The Importance of Dignified Feedback
Prepare yourself for the tough conversations
Is Colorado the worst place to work in the country? Does it have terrible, poorly trained managers? Without training, people in leadership roles think their job is a big picture activity, but they are wrong. Being a great leader means we are managing as well, and this is a learned skill. Unfortunately, very few companies invest in teaching this.
First, it's important to talk about the importance of using the right management style at the right time given the employee's confidence and ability to do the job. Micromanaging and under-managing employees are the top reasons people hate their jobs. But there is an easy model to figure out what style to use when. It's also necessary to talk about the importance of managing emotions at work.

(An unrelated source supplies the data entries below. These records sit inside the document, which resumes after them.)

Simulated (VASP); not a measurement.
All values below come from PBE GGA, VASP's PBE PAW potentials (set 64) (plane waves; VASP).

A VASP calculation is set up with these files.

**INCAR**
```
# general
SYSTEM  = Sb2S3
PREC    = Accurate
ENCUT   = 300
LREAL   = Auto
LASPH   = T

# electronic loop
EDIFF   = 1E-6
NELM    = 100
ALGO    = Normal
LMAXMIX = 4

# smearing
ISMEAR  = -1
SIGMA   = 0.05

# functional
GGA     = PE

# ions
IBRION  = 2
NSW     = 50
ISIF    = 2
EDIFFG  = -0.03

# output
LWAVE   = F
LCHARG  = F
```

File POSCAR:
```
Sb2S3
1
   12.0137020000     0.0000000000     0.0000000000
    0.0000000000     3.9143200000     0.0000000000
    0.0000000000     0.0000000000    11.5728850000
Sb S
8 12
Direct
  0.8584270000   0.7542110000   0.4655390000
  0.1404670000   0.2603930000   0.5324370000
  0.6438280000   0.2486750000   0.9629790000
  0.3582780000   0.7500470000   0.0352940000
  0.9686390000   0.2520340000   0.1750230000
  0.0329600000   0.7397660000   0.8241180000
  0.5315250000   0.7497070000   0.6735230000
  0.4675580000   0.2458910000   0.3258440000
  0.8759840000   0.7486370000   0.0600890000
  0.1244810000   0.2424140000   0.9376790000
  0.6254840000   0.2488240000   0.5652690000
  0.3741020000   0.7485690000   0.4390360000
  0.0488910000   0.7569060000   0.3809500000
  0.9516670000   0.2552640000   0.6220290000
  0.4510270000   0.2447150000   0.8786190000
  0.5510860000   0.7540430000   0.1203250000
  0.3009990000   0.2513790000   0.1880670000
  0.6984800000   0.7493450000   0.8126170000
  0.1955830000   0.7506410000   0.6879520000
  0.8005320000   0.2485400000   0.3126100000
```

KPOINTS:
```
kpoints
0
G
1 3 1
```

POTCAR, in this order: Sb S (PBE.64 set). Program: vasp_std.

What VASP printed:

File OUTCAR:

The third piece of the puzzle is providing dignified feedback.
Have you ever watched someone berate someone else – just tear them apart? What emotion do you feel as you watch this event unfold?
For most people, it's a sense of horror and embarrassment for both parties. We usually feel bad for the person who's being yelled at, and we feel anger for the person who's doing the yelling. At work, when we know more of the story, we usually tolerate this behavior as feedback. But at its core, it's humiliating for both parties. Feedback is essential to being a successful manager and leader, but it must be dignified.
A few years back, I made a quick hiring decision and did not follow the proper protocol. Within a few weeks, my new employee was failing to perform, creating conflict and costing money. While I was trying to use emotional intelligence, I found myself on the verge of yelling at her to just do her job. I was in for a challenging feedback conversation – we both needed to adjust.
There are two methods I could take to provide adequate feedback to achieve different results.
I could say: "You're pissing me off. The entire team feels the weight of your drama and I'm sick of it. Snap out of it and start doing what you were hired for – Sell!" She would have been disgraced, and I wouldn't have done anything to help her.
When I must have a difficult conversation, I prepare by thinking through the following steps:
- What's my desired outcome?
- What will probably become a trigger for me?
- What might trigger the other person?
- What is the specific action I would like for them to take?
In this case, my desired outcome was I wanted her to get to know the team better; I wanted to tee up some warm sales calls and I wanted her to stay with us. I knew that her trigger point was that she didn't take feedback well and would likely get defensive.
Practice giving the feedback to yourself in a dignified fashion, so you feel proud. There are several ways to start such a conversation:
- "Here's how I see things going..."
- "I like," or "I wish..."
- "I want you to be successful at reaching your goal. How can I support you?"
You will benefit from knowing each person's strength.
Running a business is about results, not just the team. Everyone must hit their goals to keep the train on the tracks.
Some conversations, to achieve these results, are challenging. But better dignified than embarrassing for everyone involved.
If you're giving feedback, and you know you could come across as a jerk, try again. Your goal is to empower your people as a leader. You want your employees to feel great. You will not benefit from an unhappy staff, because those same people won't be able to take care of your customers, aren't easy to manage, do not care about your profit goals, etc.
Practice being deliberate. Practice refining. Don't be nervous about hard conversations. Lead less. Manage more.